When Thomas Stanley and William Danko began to research wealthy people for their book, “The Millionaire Next Door,” they found among other surprises that a high percentage of multi-millionaires did not buy brand new cars though they technically could afford them.
Reading that book sparked me into finding out why, and I definitely recommend it to anyone wondering what wealthy people are like as a whole. It’s in studying the behavior of successful people that you can follow the same path for yourself. Since cars are one of the most expensive purchases people make, it’s important to know how they can impact your finances.
With the exception of some rare and collector vehicles, you have to be careful about your use of the word “investment” with them. Traditionally, investment refers to putting your money into something that increases in value over time.
Unless they’re unique in some way, nearly all cars go down in value. The highest percentage of depreciation usually occurs in the first five years. It doesn’t make them bad things by any means. I personally like cars, and people should definitely enjoy them for what they’re designed to do. You just have to be reasonable about them from a financial standpoint if you want to succeed overall in your finances.
From a marketing standpoint the word investment has been used to refer to cars that go down in value slower than the average vehicle, also known as “holding” their value. This excites some people who wouldn’t be that excited to buy a piece of real estate or a mutual fund that drops in value slower compared to their peers. There are a lot of great reasons to buy a high-quality vehicle, but they’re very rarely assets in the financial sense of the word.

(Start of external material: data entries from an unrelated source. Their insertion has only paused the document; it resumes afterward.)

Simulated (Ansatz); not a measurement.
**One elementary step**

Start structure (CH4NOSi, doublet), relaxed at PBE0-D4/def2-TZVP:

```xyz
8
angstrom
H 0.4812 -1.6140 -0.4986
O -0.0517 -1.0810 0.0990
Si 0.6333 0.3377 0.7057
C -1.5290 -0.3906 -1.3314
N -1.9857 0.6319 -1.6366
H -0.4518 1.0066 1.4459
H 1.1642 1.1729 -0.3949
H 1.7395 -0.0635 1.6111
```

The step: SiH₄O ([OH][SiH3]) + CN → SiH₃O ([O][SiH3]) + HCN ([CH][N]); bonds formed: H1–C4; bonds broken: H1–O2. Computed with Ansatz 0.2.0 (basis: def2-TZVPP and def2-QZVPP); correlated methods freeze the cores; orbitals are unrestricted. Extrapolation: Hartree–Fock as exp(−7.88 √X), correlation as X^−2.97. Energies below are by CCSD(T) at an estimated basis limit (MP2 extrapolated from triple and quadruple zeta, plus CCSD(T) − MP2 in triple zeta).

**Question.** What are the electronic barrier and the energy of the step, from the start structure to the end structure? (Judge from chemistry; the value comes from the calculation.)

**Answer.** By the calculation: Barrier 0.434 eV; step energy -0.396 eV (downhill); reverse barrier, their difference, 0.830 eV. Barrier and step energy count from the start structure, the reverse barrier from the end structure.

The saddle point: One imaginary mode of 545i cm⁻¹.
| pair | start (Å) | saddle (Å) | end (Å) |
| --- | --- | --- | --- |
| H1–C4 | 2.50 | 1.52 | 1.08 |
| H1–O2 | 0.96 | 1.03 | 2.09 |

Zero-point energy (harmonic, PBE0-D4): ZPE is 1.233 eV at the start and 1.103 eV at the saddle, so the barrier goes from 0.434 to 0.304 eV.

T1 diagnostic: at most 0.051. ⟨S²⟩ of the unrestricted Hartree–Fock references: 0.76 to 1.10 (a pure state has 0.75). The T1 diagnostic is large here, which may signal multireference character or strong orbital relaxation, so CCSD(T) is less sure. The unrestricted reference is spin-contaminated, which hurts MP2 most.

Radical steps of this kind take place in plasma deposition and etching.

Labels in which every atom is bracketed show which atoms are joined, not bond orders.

How you approach purchasing a vehicle can help or hurt your finances however. If you buy a car out of your financial range (for example, a car that costs 50% or more of your yearly income), the payments will strain the rest of your budget. Plus you’re paying interest payments on something going down in value-the transaction is hitting you financially in two ways. It’s better when you start out to have a less expensive but paid-for car and put aside the cash for your next one (that would have been your car payment anyway if you’d gone the other route).
When you can afford the upgrade car, you can sell the older one and put the money toward the next upgrade. I’ve personally known people who have nice cars and no payments by taking that approach for several years. The “one-payment” plan usually weirds out the car dealership, but it’s fun from a buyer’s standpoint. I look forward to doing that myself for all the future cars I buy.